Featuring a stellar Saoirse Ronan as young emigrant Éilis Lacey, Brooklyn tracks one young woman’s attempt to discover a sense of self as she journeys from her small town existence in Enniscorthy, Wexford, to Brooklyn, New York in the 1950s. Director John Crowley may often shoot with rose-tinted lenses, yet thanks to some wonderful performances and Nick Hornby’s balanced screenplay, the warmth at Brooklyn’s core gradually wins you over, an emotionally involving tale of one woman’s crisis of personality.
Leaving behind her doting sister (Fiona Glascott) and mother (Jane Brennan), Éilis settles in the boarding house kept by Julie Walters’ scene-stealing Mrs. Kehoe. Initially struggling to find her feet, things begin to look up following a chance meeting with smouldering, Brando-aping Italian-American Tony (Emory Cohen). Yet, following a traumatic event back home, Éilis is forced to return for a brief period, finding upon arrival that she’s very much expected to stay, not to mention fielding an unexpected, unshakeable connection with prosperous Jim Farrell (Domhnall Gleeson). If this arc sounds a little familiar, Brooklyn’s execution only reinforces the traditional values at the story’s heart. Crowley’s direction favours slow dissolves between scenes that recall films of the period, the heightened performance styles of supporting characters like Jim Broadbent’s sympathetic Father Flood and Walter’s Mrs. Kehoe occasionally threatening to spill over into caricature. Taken as a whole however, these tendencies ultimately works to the film’s advantage, a throwback quality lending Crowley’s film a sense of warmth and timelessness. It’s a film primarily concerned with a woman’s conflicting relationship with tradition, and stylistically, Brooklyn is steeped in it.

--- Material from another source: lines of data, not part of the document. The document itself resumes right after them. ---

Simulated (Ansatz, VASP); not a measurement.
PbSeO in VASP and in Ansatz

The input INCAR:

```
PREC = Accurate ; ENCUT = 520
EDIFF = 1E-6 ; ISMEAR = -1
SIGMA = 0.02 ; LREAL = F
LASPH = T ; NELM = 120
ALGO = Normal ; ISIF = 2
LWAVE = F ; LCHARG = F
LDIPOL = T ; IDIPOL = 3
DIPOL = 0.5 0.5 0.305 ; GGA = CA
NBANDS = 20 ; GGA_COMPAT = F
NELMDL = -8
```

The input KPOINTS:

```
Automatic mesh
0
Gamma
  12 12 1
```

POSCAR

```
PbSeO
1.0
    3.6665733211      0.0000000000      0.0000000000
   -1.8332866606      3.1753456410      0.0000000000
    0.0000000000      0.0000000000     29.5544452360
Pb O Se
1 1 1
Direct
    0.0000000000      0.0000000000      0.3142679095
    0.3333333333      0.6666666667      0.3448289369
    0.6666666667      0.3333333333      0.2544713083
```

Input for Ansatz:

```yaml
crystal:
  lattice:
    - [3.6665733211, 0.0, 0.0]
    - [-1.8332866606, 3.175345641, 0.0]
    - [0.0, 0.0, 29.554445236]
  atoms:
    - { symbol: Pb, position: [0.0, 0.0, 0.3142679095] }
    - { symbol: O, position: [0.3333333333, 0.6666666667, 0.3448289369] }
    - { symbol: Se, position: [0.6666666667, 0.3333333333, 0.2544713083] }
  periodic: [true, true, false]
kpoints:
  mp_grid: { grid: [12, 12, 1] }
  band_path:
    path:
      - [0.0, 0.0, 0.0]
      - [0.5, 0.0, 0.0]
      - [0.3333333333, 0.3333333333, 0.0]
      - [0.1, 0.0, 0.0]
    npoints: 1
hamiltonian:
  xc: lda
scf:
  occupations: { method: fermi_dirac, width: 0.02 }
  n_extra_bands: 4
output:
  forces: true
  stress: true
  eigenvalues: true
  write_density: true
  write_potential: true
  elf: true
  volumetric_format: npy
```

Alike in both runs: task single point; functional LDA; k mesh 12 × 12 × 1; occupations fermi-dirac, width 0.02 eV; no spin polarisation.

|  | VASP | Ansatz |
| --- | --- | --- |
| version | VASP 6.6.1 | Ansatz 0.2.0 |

Formerly best known for his depictions of foppish English males, Hornby makes it three for three by once again successfully inhabiting a female perspective, following screenplays for An Education and Wild. Brooklyn skews broad in its occasionally postcard approach to Irish-ness. Enniscorthy and boarding house scenes see classic mammy-isms rattled out (“I’ll have to leave a key out, you’re not waking me up at that hour”). As you’d expect, Walters devours the OTT stylings of Mrs. Kehoe with gusto. Irish audiences may crack a chuckle. Internationally, they’ll be rolling in the aisles.
Brooklyn’s melodramatic tone might put off the more cynical, not least in the sequence of events that cause Éilis to return to Ireland, yet there is an pleasant ambiguity to how Éilis engages with her Irish identity. Her first Christmas day away from home, she volunteers at a soup kitchen for New York’s lost Irish, culminating in a solemn sing-song and many a distant, downward glance. Moving as the sequence aims to be, it’s undercut with an ambivalence, generating the impression that while she might be able to empathetically engage with the broken dreams her nation’s history, this doesn’t conflict with Éilis’ quiet determination to write her own story. As she finds herself succumbing to mounting pressure to settle at home with Farrell, his gentle, homely nature sees him come to embody the warm tug of the homeland.
Hornby’s focus upon the contradictions and indecision at Éilis’ core make her an occasionally frustrating protagonist, yet ultimately makes Brooklyn a rewarding viewing experience, right through to its somewhat decisive denouement. Frequently framed in close-up, Ronan expertly conveys the sea of conflicts within Éilis. It’s a performance defined by a subtle revelation of the woman Éilis is bound to be, gradually stripping back a guarded exterior as Éilis makes her unsteady steps towards independence.